If you, our loyal readers, didn’t already see this one pass through on the news cycle earlier this week, you might want to take a look. The firm ISE (Independent Security Evaluators) has engaged in a second major review of routers, NAS, IoT, and related networking devices targeted at the SOHO and entry-level enterprise market, and found a range of active exploits ranging from minor all the way to root shell access.  Threatpost has a summary of the research paper the ISE team issued, and suffice to say it includes major products from Asus, Buffalo, Lenovo, Netgear, and others.

Major Brands, Major Issues

Here’s a particularly palpitating piece on one of Netgear’s primo products, purportedly pillaged by pusillanimous perfidy per the ISE paper producers:

The NETGEAR Nighthawk X10 R9000 is a high-end flagship router, supporting a variety of traffic management and administrative features. The primary user interface for this device is a web application, but a SOAP-based mobile application is also available. Within either interface, an administrator may manipulate common network settings, view device logs, manage Quality of Service as well as various other settings.

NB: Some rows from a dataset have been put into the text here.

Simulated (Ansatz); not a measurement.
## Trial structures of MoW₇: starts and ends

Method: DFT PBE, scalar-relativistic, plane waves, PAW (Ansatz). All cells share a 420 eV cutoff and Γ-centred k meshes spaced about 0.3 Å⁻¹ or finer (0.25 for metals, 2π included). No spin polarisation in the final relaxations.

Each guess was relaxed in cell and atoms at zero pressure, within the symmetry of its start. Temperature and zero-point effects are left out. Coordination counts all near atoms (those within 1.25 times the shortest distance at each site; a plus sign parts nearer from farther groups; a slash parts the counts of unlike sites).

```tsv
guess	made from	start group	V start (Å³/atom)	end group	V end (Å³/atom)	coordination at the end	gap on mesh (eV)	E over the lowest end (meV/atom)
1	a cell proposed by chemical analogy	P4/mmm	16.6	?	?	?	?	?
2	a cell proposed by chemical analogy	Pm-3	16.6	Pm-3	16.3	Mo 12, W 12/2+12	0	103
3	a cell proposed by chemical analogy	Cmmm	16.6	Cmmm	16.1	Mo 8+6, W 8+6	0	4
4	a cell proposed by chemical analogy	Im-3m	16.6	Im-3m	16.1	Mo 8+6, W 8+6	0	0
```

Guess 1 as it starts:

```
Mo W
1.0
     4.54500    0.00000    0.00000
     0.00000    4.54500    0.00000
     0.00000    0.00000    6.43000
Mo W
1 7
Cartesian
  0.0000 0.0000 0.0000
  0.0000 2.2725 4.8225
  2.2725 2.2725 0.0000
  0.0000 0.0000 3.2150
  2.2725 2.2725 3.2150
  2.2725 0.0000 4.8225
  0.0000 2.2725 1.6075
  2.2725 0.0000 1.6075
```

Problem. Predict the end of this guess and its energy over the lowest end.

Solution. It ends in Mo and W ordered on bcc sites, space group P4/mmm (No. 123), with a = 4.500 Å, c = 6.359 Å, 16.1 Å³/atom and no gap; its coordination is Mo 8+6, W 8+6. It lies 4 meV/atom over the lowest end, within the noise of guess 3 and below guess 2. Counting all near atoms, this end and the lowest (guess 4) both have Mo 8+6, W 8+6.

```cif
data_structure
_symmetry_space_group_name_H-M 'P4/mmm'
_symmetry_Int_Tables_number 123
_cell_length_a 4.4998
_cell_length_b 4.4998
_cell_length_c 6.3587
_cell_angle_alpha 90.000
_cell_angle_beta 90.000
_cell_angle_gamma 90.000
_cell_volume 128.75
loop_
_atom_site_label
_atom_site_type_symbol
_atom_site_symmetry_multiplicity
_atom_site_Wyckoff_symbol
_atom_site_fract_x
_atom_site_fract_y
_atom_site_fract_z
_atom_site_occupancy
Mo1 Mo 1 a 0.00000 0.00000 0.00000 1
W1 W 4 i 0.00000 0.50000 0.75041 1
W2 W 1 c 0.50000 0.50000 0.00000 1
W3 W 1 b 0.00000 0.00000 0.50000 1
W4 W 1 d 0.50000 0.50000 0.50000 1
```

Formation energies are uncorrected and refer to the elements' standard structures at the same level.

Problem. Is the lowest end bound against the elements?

Initial testing of the administrative mobile application revealed that the “X-Forwarded-For” HTTP header is interpreted by the application. This header is commonly used by load balancers to convey a client’s IP address to downstream services, but it can lead to unexpected issues if used improperly. This device appears to interpret the header’s contents as the client’s real IP address, overriding any previous values. This device also appears to whitelist requests from its own IP address, allowing internal use of the API without managing authentication. When combined, these two functionalities give an attacker the ability to bypass all authentication checks on the SOAP API.

The ISE product appears to be reasonably well-written papurrr that includes methodology descriptions and code snippets of the exploits, so if you’re a network admin, a security researcher, or just a concerned citizen with a laser printer and 50,000 mp3s to keep secure from that aspiring PenTester next door who likes to harass your home network with a WiFi pineapple, it’s worth a look.